The Gift that gives
Today in the three kings the wisdom and power of the world kneel before the foolishness of God, and unlike some, their response is not fear and anger but gratitude. In the act of responding, of seeking and finding, these gentiles are a foretaste of the feast, a tithe to God of all the peoples to come.
The response of worship, the capacity to bless and the impulse to give, are fundamental marks of what it is to be a human being. And it is these human responses that, for the rest of our lives and against much opposition, are being purified and recalibrated to their proper end—God—and to their proper motive, love that seeks first not its own good but that of the Other.
In Jesus we see how this all works, and from both sides. God takes every risk and holds nothing back; in Jesus we see what worship and self-gift look like when a real human being does it. For this is all Jesus’s business in the world, not only to show us what the Father is like, but to reveal the Father himself. At the last supper Philip says to Jesus, “Show us the Father and it is enough.” And Jesus says, “Have you been with me so long, Philip, and still you do not know me? If you have seen me, you have seen the Father.”
And here is the note of dissonance to which we must pay attention. St Matthew tells us that, when King Herod heard the news of the wise men, he was afraid, and all Jerusalem with him. Jerusalem, the city set on a hill, failed of its capacity to bless and its destiny to worship the highest good. Jerusalem, the city of peace, showed instead the face of the city that killed the prophets and stoned those who were sent to her.

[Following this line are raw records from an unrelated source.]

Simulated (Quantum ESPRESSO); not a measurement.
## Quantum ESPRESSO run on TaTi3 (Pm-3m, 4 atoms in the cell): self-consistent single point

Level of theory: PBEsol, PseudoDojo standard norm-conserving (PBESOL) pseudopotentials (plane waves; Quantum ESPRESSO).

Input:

Alongside the three kings with our little camels of self-gift following behind us to the monastery, we’ve lain all we are at Jesus’s feet. And as much as we’ve been able to begin to give, Jesus accepts. Someday it will seem to be only a pittance, but at the time it was our all. As Jesus reveals himself to us, revealing the Father, he helps us see that there is more yet to give, and strengthens us to give it. By the light of his mercy, little by little, we are allowed to see just how much of ourselves we’ve held back. And our response to this turns out not to be fear and guilt, but deep joy and gratitude. To the degree that we are being purified, we see that complete self-gift is what we were made for.
For the rest of the time this creche is in the chapel, let us let this Infant search us. Let him call out of us all our gifts of love, let him see what crowns we might still have with us to set down before him.